What Are the Weirdest Places You've Spotted Linux?
colinneagle writes "Bryan Lunduke recently pulled together a collection of the weirdest places he's found Linux, from installations in North Korea and the International Space Station to a super-computer made out of Legos and computer engineer Barbie. Seen any weird places for Linux not mentioned in this list?"
Like many others, I had several shitty jobs during college. One of those jobs was delivering pizzas for Papa John's. Running in the office of our store was a desktop computer with some really locked-down Linux on it that was limited to running some awful console program and a PDF viewer.
At the Toronto Linux Users Group I heard a story about how the parking meters used to crash because some setting would randomly kill processes when Linux was running low on memory.
I once saw Linux on some average users desktop. Total non-techie, and there he was using Ubuntu.
"This year is going to be it."
I was at a Chuckecheese with the kids for one of their friends birthday parties when one of the machines freaked out...
It was a photobooth that took your picture, and then made a sketch like version of your picture and printed it out for you..
When the employee came to reset it, I got to see either Redhat or Cent boot up.. Somewhere I've got a picture..
Having sex under a BSD license is the way to go.

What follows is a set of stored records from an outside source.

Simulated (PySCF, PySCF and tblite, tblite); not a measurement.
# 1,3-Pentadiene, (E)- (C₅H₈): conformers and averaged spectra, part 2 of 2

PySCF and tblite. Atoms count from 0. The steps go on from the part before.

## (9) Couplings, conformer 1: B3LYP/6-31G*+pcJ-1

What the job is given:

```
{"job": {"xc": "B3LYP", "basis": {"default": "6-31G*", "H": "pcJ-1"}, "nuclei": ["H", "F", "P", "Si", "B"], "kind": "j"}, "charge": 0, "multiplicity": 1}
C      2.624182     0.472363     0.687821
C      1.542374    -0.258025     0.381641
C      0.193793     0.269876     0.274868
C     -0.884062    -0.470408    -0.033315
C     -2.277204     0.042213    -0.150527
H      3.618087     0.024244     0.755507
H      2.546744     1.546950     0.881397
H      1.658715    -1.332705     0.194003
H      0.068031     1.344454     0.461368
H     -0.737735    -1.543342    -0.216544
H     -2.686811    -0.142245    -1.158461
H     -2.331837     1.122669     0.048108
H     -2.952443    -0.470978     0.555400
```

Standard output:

I was stationed at a small base just outside roswell and we were dispatched to investigate an aircraft crash site. when we arrived these little grey guys were running all over the place waiving their arms about, when I looked inside the strange sausage shaped craft there was a computer teriminal running that I had no idea what it was until 1992 when I first saw linux.
Those little guys were running linux. I think they were put in a government protection program and one of them was shipped off to Finland.
Do not look at laser with remaining good eye.
Got to watch the headrest units do an infinite reboot loop from DC to Dublin on a United flight last year. Every single one on the plane was doing it, for 7 hours straight.
Last year, I visited the Palazzo Valentini in Rome, which is just a few steps away from Piazza Venezia and within falling distance of Trajan's column. They dug up some Roman remains of houses and temples in the basement of a more modern building. They did quite some effort to make it into a multimedia show, with beamers projecting accurately aligned overlays of all kind of things that had disappeared. One cool effect was for example to extend a mosaic, of which only a small piece was left, over an entire room. I was observing how the tour-guide started the shows, he was just launching a VLC player or so on a linux box sitting in a rack in the corner. From the looks of the icons, it was probably an older version of Ubuntu (8.04 or 10.04).
karma police: arrest this man, he talks in maths; he buzzes like a fridge, he's like a detuned radio. [radiohead]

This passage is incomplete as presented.